Gass’s Compressed and Displaced Narrative
Gass’s entry presents an editorial puzzle. As published, it conflates events from the descent out of the Bitterroots with the canoe-camp period, describing the party meeting a hunter on a ridge, descending into “a fine large valley, clear of these dismal and horrible mountains,” and being received by the Nez Perce. He refers to Clark’s reconnaissance in the past tense:
Capt. Clarke met us here: he had been over at the river, and found the distance 18 miles and a good road from this place. He thinks we will be able to take the water again at the place he had been at
The 18-mile figure and the reference to five hunters left at the river clearly belong to events of 22–24 September, not the 25th. This temporal compression reflects the well-known editorial reworking of Gass’s manuscript by David McKeehan for the 1807 publication, which smoothed Gass’s terse field entries into more polished retrospective prose. Where Clark and Ordway record a single day’s activity, Gass’s entry reads as a summary spanning the arrival at the Nez Perce villages.

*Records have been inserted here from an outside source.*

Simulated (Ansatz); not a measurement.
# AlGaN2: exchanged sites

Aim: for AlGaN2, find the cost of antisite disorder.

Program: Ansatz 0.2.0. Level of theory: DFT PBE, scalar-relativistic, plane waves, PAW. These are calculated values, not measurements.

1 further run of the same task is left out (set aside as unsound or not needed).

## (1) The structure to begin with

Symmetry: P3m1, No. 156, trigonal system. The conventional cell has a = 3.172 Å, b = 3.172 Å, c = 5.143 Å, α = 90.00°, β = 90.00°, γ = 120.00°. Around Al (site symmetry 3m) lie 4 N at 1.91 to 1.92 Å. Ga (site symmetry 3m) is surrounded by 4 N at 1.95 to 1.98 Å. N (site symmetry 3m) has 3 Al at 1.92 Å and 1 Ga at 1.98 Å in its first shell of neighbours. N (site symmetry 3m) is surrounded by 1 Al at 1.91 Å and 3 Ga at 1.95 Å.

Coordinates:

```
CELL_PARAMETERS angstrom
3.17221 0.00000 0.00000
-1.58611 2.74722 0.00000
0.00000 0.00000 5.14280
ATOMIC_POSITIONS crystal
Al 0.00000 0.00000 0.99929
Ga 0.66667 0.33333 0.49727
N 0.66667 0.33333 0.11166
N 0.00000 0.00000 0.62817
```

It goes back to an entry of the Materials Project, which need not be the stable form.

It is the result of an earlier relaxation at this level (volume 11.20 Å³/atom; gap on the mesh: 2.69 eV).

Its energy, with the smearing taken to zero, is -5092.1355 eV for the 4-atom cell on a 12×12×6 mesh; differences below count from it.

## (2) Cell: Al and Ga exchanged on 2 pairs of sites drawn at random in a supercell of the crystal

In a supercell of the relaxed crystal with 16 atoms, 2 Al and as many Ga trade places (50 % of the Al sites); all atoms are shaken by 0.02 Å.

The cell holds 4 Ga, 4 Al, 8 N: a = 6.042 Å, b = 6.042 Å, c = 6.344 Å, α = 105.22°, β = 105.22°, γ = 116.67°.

Gass also offers the day’s sole sustained ethnographic note — that the camas roots “are made into a kind of bread; which is good and nourishing, and tastes like that sometimes made of pumpkins” — a comparison neither Clark nor Ordway draws. Whether the simile originates with Gass or McKeehan is uncertain, but it exemplifies the published Journal‘s tendency to translate expedition experience into terms accessible to an Eastern reading public. Across the three accounts, the same day yields a captain’s technical survey, a sergeant’s camp ledger, and a carpenter’s published memoir — three registers that together recover what no single narrator captures alone.